A further example of the contemporary challenges of Internet Governance can be found in the recent breakdown of negotiations to agree a new International Telecommunications Treaty (ITR) in December 2012 at the World Conference on Telecommunications in Dubai (What really happened in Dubai – The disagreements in Dubai reflect a clash of two different international approaches to the regulation of the Internet.

Since 1998 the Internet’s Domain Name System (DNS) has been administered by the Internet Corporation for Assigned Names and Numbers (ICANN) – a California-based not-for-profit which currently operates under a Memorandum of Understanding with the US Department for Commerce. At the first and second World Summits on the Information Society (WSIS) in Geneva in 2003 and Tunis in 2005, several countries including China, Brazil, India and Russia express concern over the US government’s proximity to the technical levers operating the DNS and sought to bring ICANN’s operations under the centralised control of an international agency such as the United Nations. In response the United States, the EU and others strongly resisted any moves to undermine the status quo which they believe preserves ICANN’s independence and limits the scope for the Internet’s technical operation to be manipulated by governments.
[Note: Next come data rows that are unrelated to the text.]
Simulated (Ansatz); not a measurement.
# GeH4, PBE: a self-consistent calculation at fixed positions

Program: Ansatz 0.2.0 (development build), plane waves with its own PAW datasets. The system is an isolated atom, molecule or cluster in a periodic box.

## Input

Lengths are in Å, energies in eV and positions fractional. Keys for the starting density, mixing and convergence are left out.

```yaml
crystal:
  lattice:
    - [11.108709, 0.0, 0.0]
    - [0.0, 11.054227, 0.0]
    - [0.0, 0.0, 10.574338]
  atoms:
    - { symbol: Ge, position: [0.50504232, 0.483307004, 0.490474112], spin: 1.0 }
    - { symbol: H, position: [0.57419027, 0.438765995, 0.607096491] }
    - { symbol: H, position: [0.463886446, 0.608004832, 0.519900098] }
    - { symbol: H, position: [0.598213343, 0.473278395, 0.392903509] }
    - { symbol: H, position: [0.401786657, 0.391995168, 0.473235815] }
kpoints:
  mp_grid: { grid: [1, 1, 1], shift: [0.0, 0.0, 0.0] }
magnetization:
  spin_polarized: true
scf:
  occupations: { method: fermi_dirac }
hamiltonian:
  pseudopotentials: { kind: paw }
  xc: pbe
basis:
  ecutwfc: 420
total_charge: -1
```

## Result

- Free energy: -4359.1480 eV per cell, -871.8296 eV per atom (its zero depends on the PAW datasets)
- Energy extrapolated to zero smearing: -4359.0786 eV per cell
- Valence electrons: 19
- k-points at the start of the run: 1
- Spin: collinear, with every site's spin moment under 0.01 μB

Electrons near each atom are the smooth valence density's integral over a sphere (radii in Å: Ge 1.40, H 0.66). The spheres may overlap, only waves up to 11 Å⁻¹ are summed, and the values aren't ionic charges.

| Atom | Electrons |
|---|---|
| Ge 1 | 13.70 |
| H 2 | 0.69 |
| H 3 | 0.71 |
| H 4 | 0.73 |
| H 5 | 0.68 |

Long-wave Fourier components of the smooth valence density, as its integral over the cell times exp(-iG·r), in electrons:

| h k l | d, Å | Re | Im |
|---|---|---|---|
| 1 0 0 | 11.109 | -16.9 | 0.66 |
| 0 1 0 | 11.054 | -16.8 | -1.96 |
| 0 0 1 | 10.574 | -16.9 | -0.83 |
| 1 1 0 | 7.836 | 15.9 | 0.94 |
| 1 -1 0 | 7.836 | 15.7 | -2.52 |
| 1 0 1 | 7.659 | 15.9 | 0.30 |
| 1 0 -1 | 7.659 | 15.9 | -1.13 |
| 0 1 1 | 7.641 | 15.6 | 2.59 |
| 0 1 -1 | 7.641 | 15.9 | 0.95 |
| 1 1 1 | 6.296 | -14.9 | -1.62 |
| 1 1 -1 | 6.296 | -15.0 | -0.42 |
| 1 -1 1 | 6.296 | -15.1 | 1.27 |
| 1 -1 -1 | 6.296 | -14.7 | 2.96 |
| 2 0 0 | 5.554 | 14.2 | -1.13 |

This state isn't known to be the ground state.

The compromise brokered at the 2005 WSIS was the creation of the annual Internet Governance Forum sponsored by the United Nations to provide a platform for multi-stakeholder input (from civil society and industry as well as governments) and discussion on the governance of the Internet. Nevertheless, the polarisation of approaches between the current model of multi-stakeholder governance (which maintains a link with the US administration) as opposed to the traditional intergovernmental model continues to characterize the debate around the governance of the Internet.

During the Dubai negotiations in December 2012 the United States and the European Union blocked a series of resolutions, including one tabled by China, Russia and several Arab states which sought to give governments “equal rights to manage the internet” (Economist Blog, December 2012). As a result of multiple attempts to introduce references to the Internet in the new ITR which the United States and others feared might embolden governments to censor or meddle with the Internet’s infrastructure, the conference ended in failure with only 89 of the 144 countries present agreeing to sign the revised ITR (Economist, December 2012).